“Schooling and education are not the same thing. They aren’t even distantly related.” -John Taylor Gatto
Compulsory schooling is the sacred cow of America (and many countries.) How could I possibly suggest it shouldn’t be a thing?
John Taylor Gatto, former NY city Teacher of the Year, quit after 30 years declaring that “school hurts children.” I Quit — Education Revolution
Gatto understood something about humans with which I agree: People are radically different, with different gifts, strengths, and bents. Everyone learns differently, is interested in different things and needs a variety of atmospheres and experiences for growth.
Conformity doesn’t belong in the classroom
Schools are designed to conform. The classroom is geared for the “average” student when hardly such a thing exists. It’s very concept attempts to squeeze an infinite number of human possibilities into a tiny framework, using shame as its tool.
As I’ve looked across the learning landscape both as a high school classroom teacher, then as a homeschooling mom, I know the damage schooling does to many children, and I’ve seen the tear-filled eyes of students who feel like failures because they don’t fit neatly inside the box.
I have made them feel like that.
I wrote a letter of apology to one of my students after quitting, and it needs to be sent to millions others.
Here is why the letter needed to be written:
We, as a society, elevate one kind of intelligence over every other kind. You do it. I do it. What do you say when you are describing someone who scored exceptionally high on the SATs, or has several college degrees?
“She is so smart.”
Which is true. But do you use that same language to describe the guy who can take a car apart and put it back together, even though he scored lower on his tests? Does he get paid a similar wage to someone who is in a more academic career?
What about the artist who can do what others consider impossible? But struggles with math because his brain is simply wired differently. (He is put in a learning disabled class, his worth permanently altered.)

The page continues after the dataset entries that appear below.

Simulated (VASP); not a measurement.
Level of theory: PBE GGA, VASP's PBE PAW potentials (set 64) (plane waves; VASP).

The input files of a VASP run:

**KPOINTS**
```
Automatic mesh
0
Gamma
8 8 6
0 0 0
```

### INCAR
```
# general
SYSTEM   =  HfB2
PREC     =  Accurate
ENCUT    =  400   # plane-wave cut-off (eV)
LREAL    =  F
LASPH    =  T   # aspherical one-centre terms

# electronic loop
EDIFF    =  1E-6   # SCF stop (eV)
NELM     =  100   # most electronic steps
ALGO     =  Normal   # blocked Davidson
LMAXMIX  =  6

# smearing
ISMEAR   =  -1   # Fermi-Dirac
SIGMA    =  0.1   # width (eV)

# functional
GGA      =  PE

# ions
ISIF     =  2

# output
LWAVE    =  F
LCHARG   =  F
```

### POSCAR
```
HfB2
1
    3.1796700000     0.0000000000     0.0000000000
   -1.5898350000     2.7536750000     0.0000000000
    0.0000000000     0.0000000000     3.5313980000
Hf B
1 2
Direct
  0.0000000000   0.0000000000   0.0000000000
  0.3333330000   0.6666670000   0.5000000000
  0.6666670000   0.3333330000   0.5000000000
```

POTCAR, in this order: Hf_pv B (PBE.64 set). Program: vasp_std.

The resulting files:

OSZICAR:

No, because we don’t value intelligence as a multi-faceted thing. We limit it to a frighteningly narrow definition. And because of that, smart, capable kids become labeled as “not smart,” and the power of the mind behind the label sets them on a trajectory far less conducive to success.
The power of the mind
I heard a story told about a less-than-average student who showed little potential for success. Upon taking the SAT, he received astonishingly high scores.
People began treating him like he was smart. His grades improved, he graduated and ended up with a degree from an Ivy League school and a prestigious job.
Years later, when the SAT board researched and reviewed their test-taking standards, they discovered he had been sent the wrong test scores. His were, in fact, below average. The power of the mind.
Rewards and punishments
In school, kids are rewarded for good grades and punished for bad ones. They are rewarded for sitting still, and punished for being fidgety. They are rewarded for staying inside the lines and punished for thinking outside them. They are rewarded for following one set of rules and punished for considering alternatives.
In some sense, it’s insanity to expect this kind of uniformity in the kaleidoscope of humanity!
Children need the widest possible range of experiences in order to thrive with their set of passions, motivations and abilities.
Academia is only one small opportunity for excelling. The world depends on myriads of abilities and careers, yet we expect rigid uniformity only in academia the first 18 years of life.
Those not inclined toward an academic career must then play catch up after graduation, finding where they belong, not to speak of the emotional damage that will likely inform their self-perception for the rest of their lives.
Kids can learn the basics (3 R’s) in a few years, then should be guided and allowed to explore the world in whatever capacity suits their motivation, formal schooling, or not.
Time, boredom, freedom, access to resources and experiences — these are just a few things every child needs to discover himself and his life path.
Learning how to live — that isn’t done in a classroom and it should concern all of us.
The academically bent already have their petri dish for thriving. The entrepreneurs, inventors and creators need theirs.
Compulsion is cruel.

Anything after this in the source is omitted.